Riley was one of three men arrested in connection to an August 2020 armed robbery. He was placed on house arrest with a GPS tracker.

News 4 Investigates found Riley violated his bond more than 100 times. St. Louis Circuit Attorney Kim Gardner claims her office tried to keep Riley off the streets.

“We have what’s called oral motions to revoke bond, those can be made orally or written, and in this jurisdiction, they are made orally and that is normal practice, and that was done in this case,” Gardner said during a press conference this week.

Gardner claims her office tried three times to revoke Riley’s bond. Gardner hasn’t shown proof of her office’s motions. She claims one of the times they objected to Riley’s bond was during an August 10, 2022, hearing.

News 4 Investigates checked court transcripts from that hearing, which show prosecutors agreeing to Riley being kept on bond with a GPS tracker. There are no objections from prosecutors noted in the court transcript.

“Anytime there would be any kind of a motion to revoke, I would demand that there be some kind of record made of it so court reporter would be taking it down,” explained St. Louis defense lawyer Mark Hammer, who worked as an assistant prosecuting attorney in Washington and Minnesota before moving to St. Louis.

News 4 Investigates checked St. Louis Circuit Court bond records. The most recent records available are from December 2022 and show that over six months, 373 people who were arrested and awaiting trial were released on bond. That’s well above the 292 people who were held in jail during the same time period.

Hammer says there’s a good reason for that: cases aren’t going to trial fast enough.

“If they’re able to get you in for a trial in six to nine months, the judges feel a lot less pressure about keeping you in custody,” Hammer added.

If someone breaks their bond, lawyers on the case get notified.

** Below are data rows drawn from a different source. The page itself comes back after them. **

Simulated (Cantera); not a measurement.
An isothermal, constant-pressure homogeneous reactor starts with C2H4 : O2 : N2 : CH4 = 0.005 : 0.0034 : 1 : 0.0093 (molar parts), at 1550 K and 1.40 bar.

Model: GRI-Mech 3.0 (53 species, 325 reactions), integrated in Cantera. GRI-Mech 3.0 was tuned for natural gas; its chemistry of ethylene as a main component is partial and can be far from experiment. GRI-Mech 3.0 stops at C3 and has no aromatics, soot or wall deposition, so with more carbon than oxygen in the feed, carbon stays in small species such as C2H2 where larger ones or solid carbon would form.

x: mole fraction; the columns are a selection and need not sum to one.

Retired St. Louis Police Sgt. James Dandridge says his son is the victim in the armed robbery case involving Riley. He told News 4 that prosecutors never told his family about Riley’s dozens of bond violations.

“If someone’s under house arrest and they violate that house arrest and they’re out, you should notify that victim and warn them that the suspect is out,” Dandridge said. “I truly don’t know what’s going on down there. How is this justice for my family, for my son?”